Luxury goods companies can encourage sustainable values with their counterintuitive business models and out-of-the-box thinking

Luxury brands rely on brand love. To appeal to customers who are used to the best, to arouse aspirational desire, to inspire creativity and passion among their designers and artisans, luxury brands must instil respect, pride, and devotion. Yet luxury brands have been slower than others to openly embrace sustainability and social responsibility. In part, this is a matter of complacency with their prior achievements. Luxury brands have a long history of treating rare materials with due care and respect for their preservation. Their artisans are no mere labourers, and luxury brands have always understood that appropriate working conditions are a prerequisite for producing the quality work they require.

Luxury brands also have a long history of philanthropy and support for the arts. So, when challenged on their practices, luxury brands can truthfully claim that they have been pursuing sustainability and social responsibility all along. But the world has also moved on. Promoting the arts is a limited view of luxury’s role in the world and what it represents to people. In the shift from “if” to “how,” luxury brands must not just be supporters, but proactive problem solvers. And they have to make the quantum leap from being responsible businesses to actually creating shared value.
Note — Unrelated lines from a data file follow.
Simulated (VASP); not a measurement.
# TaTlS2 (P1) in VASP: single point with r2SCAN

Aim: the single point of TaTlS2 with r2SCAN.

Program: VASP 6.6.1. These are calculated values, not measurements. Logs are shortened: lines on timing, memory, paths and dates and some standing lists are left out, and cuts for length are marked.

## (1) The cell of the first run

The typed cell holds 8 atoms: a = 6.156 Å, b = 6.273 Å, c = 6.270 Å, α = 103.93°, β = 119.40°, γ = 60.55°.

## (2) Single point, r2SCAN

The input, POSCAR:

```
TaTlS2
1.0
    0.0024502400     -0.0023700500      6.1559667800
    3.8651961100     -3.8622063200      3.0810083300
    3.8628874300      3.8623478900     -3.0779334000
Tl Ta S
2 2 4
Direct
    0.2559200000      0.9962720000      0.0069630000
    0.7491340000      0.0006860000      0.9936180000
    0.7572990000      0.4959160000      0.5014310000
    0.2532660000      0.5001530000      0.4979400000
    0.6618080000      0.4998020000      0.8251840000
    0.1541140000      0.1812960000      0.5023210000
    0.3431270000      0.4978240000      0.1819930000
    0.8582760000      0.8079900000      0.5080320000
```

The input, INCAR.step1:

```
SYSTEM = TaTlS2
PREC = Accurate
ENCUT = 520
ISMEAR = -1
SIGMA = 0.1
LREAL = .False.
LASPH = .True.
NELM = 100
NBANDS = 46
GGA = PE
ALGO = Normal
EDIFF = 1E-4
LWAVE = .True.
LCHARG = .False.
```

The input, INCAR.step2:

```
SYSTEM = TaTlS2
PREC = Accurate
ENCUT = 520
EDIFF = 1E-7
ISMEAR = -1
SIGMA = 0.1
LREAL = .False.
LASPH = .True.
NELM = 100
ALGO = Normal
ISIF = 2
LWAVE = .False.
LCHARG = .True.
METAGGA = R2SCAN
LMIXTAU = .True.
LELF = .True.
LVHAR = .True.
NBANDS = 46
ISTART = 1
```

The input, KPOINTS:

Philanthropy alone won’t cut it
 

This leaves luxury firms with a complex dilemma. How do you reconcile public demand for accountability with consumer demand for products and investor demand for profit and growth?
How do you motivate teams to reengineer processes and think differently about their work? How do you integrate the growing awareness of communal needs into a value proposition centred
on self-indulgence? Shared value is more than just a mechanism like sustainability, or a philosophy like social responsibility. Shared value is a conviction that drives a company to create the most,
and most broadly felt, value possible.

To look for luxury’s shared value, we have to look beyond the product. It has been ages since the product encapsulated the value of a luxury good all by itself. Luxury brands, much more than others, trade on reputation and goodwill. They invest heavily in their visibility and their affiliation
with leading social and cultural figures. Luxury’s value is thus in the power of combining operations and communications: its content, its messages, its visibility, its desirability, its influence, its unique
propensity to steer values and shepherd the crowd. It is in the power to shape people’s thinking, values, and behaviour by showing them what they should aspire to. Luxury can move the dial.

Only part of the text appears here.